Unfortunately, the basic premise that Collette and Diaz are sisters with a deep, unspoken bond just doesn't fly, and it's not because one is a average-looking brunette and the other is a model-thin blonde. No, somehow they lack the casual onscreen chemistry that should have been able to develop given that the film runs a wearisome 130 minutes long. Part of the problem is that after a nigh-unforgivable act of betrayal, the sisters spend the majority of the film separated.
More successful is the relationship between Maggie and her long-lost grandmother Ella (Shirley MacLaine), who takes Maggie under her wing. After Diaz powers through the first act playing an annoying drunk and petulant brat, she settles into a rather quiet, understated performance that nicely balances MacLaine's restraint. The Oscar-winning legend proves that she can still own the screen even when she does nothing but glance and purse her lips.
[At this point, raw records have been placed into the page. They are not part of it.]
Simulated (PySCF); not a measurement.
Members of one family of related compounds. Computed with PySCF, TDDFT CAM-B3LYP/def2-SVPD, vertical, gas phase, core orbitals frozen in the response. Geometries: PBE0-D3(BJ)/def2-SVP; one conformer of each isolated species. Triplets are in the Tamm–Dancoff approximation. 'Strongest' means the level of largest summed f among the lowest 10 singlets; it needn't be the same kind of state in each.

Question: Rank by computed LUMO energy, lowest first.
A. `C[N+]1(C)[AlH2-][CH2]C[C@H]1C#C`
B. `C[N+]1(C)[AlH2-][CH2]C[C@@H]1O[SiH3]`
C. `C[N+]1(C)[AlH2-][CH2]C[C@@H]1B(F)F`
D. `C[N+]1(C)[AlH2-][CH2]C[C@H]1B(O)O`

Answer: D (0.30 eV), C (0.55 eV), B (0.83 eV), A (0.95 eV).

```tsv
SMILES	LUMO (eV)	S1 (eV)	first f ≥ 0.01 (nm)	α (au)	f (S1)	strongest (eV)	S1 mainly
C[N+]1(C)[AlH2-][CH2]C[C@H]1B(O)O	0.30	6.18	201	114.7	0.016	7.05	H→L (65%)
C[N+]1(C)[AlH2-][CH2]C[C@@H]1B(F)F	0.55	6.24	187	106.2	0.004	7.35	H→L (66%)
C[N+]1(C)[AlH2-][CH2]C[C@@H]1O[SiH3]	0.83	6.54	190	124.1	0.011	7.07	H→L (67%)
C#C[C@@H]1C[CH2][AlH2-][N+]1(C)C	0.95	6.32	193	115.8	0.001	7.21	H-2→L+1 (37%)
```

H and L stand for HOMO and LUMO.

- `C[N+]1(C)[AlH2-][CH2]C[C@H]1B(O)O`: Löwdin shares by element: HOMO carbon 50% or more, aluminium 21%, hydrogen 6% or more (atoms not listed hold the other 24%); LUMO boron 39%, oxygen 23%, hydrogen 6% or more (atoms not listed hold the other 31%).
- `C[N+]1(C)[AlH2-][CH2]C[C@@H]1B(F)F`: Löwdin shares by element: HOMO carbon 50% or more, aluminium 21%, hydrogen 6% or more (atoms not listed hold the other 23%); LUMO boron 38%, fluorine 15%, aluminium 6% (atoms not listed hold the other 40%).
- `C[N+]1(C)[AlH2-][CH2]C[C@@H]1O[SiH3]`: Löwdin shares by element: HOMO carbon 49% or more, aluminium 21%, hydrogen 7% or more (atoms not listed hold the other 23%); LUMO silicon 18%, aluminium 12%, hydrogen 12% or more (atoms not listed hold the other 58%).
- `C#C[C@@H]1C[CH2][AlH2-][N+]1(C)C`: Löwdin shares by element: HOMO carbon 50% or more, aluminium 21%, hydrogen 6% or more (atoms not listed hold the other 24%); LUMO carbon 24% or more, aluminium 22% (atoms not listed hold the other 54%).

Even though it's second nature for Maggie to use her sexuality, the film's gaze colors almost every scene. If she's not walking around in underwear and stilettos (privately of course), she's strutting around in her skimpy bathing suit. While these are perfectly realistic behaviors, it's Hanson's focus on how she is observed that makes it disturbing, but perhaps that's the point. First, there's her MTV audition where she has a camera trained on her. Later at Ella's retirement village, elderly men get whiplash ogling Maggie's bikini-clad body as it passes by. The gaze isn't confined to men, though. Maggie often observes herself in mirrors and glass throughout the film, and in one scene, Rose comes face to face with her sister's cleavage before moving her eyes upward.
That said, "In Her Shoes" is an unabashedly feminine film with a female point of view. Obvious points include the multigenerational shoe fetish and the Maggie/Ella bonding moment when they watch "Sex & the City." The strangest feminine wish fulfillment comes in the form of a man. Rose's optimistic co-worker Simon Stein (Mark Feuerstein) proves to be the perfect suitor, not because he's a testosterone-laden male, but because he's a surrogate female that happens to have a Y chromosome. He reads romance novels to Rose (props for including real bodice-ripper "Captain Jack's Woman), urges her to share her feelings and is obsessed with food ("You'll want to eat with me for the rest of your life.").
Hanson ought to have set the soul-searching at a brisker pace, with less explicitly meaningful scenes. At one point, Maggie is urged to compensate for her dyslexia and reads an Elizabeth Bishop poem in its entirety on screen, followed by an equally tedious ad hoc literary analysis that just so happens to parallel her feelings for her estranged sister. Once again, since the sisters never presented a believable bond in the first place, their moping and hand-wringing when apart lack conviction.
Eventually, Rose and Maggie stand firm on their size 8 1/2 feet, which is when deep, but not necessarily surprising, secrets are revealed by Ella. Now that these three women have found themselves and each other again, the world makes sense. The conclusion is somewhat satisfying -- after all, there's a wedding -- but you have to sit through Maggie's newfound love of reciting poetry again.
Overall, "In Her Shoes" makes an earnest and commendable effort to present women as flawed but not pitiful creatures. Although the message is more about self-respect and family ties, it's often muddled by the trappings of feminine metaphor and estrogen-fueled hysterics. Solid performances by MacLaine, Diaz and the determined yet vulnerable Collette will bring the point home despite this uneven foundation.